In some embodiments of the system, the processing circuitry is configured to update said default setting in response to the user behavior following an initial setting of the array. In other words, the system has a default setting for each operational mode, in which a media file or application is opened as part of the whole setting of the display array. This can be updated over time in case the processing circuitry identifies that the specific user frequently uses a different application or a different media file as he/she approaches the system after the initial setting. When the processing circuitry identifies that the initial requirement of the user is different than the default setting, the processing circuitry changes the default setting to be suited to the personal needs of the user in an Al process of machine learning.

In some embodiments of the system, at least one of the displays is configured to receive two or more media sources and to allocate in the display respective two or more areas, each area displays a respective media source, and wherein the display is configured to display said two or more media sources simultaneously. This is typically enabled due to two or more graphics cards in the display that allow it to split the display to several areas, each area displays a different media source and also responds only to gestures, either through touch screen interface or through a mouse and keyboard interface, that are applied in its boundaries.

In some embodiments of the system, each area on the display responds only to gestures or actions applied within its boundaries.

The solutions provided by the present invention improves the ergonomic settings of the working environment and facilitate to relieve the ergonomic stress on users or viewers of the system. According to another broad aspect of the present disclosure, it provides a controller for operating the array of displays in the above-described system, by providing position states data and layout data to each of the displays.

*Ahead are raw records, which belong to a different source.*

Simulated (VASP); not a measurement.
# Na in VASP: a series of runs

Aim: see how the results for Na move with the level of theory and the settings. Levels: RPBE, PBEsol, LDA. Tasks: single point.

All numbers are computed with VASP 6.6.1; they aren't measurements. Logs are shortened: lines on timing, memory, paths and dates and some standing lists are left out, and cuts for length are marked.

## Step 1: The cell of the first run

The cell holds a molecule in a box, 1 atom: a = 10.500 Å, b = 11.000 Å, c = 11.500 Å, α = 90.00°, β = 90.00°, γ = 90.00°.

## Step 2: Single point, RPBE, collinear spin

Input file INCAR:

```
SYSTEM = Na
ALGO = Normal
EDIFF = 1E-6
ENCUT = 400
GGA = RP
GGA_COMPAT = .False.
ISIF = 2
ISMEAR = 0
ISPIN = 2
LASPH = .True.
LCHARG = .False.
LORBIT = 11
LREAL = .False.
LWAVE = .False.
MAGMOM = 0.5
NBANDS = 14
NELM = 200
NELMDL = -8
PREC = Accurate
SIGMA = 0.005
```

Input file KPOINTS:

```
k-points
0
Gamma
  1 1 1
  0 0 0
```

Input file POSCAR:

According to yet another broad aspect of the present disclosure, it provides a display array configured for accommodating within a receiving space of a desktop, and configured to display media from multiple sources, wherein: at least some of displays of the display array have position mechanisms and are controllably shiftable by said position mechanism between position states comprising (1) a flush state, in which the display is flush with a desktop surface, such that each two neighboring displays of said at least some of the displays, when are in the flush state, form a continuous surface, and (2) a range of angled states, in which the display is tilted with respect to the desktop surface; and each display is controllably operable to provide a layout of the media being displayed, such that a combination of the position states and the layouts characterizing each display in the array of displays defines an operational mode of the system.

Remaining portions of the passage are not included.